Could you give me some examples to understand squinting modifiers? I could not understand completely with the help of grammarly hand book.
Misplaced, dangling, squinting -- too many labels in my opinion.
From grammar.about.com --> "What you hear often you will believe." Often is the squinting modifier. Do you often hear? Or do you often believe? This can be fixed by placing often before the verb it is modifying.
What you often hear you will believe.
What you hear you will often believe.
Also from the same website --> "Writing an essay clearly will improve your grade." Clearly is squinting. Does it modify writing? Or does it modify improve? See if you can fix that one, Sanjay.
Misplaced (dangling) modifiers are my favorite grammatical error because they are very amusing. The author might not find the humor in them, but the reader does. Tony's elephant wearing my pajamas is an excellent example.
From chompchomp.com (I had a good laugh while reading these, by the way.)
--> "Tonya made the mistake of walking her boisterous bulldog Billy in high heels." A bulldog wearing high heels? I think Tonya was wearing high heels.
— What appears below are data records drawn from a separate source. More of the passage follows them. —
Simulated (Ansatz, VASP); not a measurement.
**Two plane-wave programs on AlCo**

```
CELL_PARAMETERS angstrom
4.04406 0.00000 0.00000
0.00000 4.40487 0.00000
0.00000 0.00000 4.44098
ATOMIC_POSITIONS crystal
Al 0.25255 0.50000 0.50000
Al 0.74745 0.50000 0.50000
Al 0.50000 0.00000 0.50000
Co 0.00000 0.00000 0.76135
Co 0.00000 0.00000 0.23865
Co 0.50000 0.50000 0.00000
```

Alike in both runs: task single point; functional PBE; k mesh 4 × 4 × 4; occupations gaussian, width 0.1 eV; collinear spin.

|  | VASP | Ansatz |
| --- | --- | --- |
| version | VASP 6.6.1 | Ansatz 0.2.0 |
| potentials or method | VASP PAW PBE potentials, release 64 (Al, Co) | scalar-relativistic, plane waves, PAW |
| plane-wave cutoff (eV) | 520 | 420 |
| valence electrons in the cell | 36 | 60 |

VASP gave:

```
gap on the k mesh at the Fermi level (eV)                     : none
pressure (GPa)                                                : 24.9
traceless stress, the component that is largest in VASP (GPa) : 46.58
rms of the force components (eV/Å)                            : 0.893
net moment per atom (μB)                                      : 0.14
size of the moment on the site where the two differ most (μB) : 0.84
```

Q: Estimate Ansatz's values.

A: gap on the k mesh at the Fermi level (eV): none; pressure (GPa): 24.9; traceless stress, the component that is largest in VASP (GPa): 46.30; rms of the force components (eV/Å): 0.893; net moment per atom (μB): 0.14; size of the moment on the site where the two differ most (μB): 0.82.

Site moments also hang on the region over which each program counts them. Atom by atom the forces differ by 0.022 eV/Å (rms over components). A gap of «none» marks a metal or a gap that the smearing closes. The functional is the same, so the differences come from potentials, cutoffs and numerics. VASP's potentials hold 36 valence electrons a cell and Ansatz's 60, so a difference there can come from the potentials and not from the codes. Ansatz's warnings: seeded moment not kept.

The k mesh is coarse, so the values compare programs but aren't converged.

--> "Emma Sue was delighted when Mr. Nguyen returned her perfect calculus test with an ear-to-ear grin." A grinning calculus test, hmm. . .
--> "Sauced with lumpy gravy, the waitress served Gilbert a plate of gray meatloaf." A waitress sauced with lumpy gravy doesn't seem very attractive.
Follow the link to the chompchomp website and scroll to the bottom of the page. Click "Start here" and check out the exercises. Some of the sentences are correct so read carefully.
|link||edited May 30 '12 at 14:00 Jody M. Expert|
A squinting modifier is also sometimes called a two-way modifier. This error occurs when a modifier is placed between two words and could modifier either one. In other words, the modifier is squinting--looking two directions--to see which word it is supposed to modify.
"One morning I shot an elephant in my pajamas."
SQUINT.....who was wearing the pajamas??
(Doesn't fit exactly my 'definition', but it illustrates the point of having to squint to figure out the intended meaning).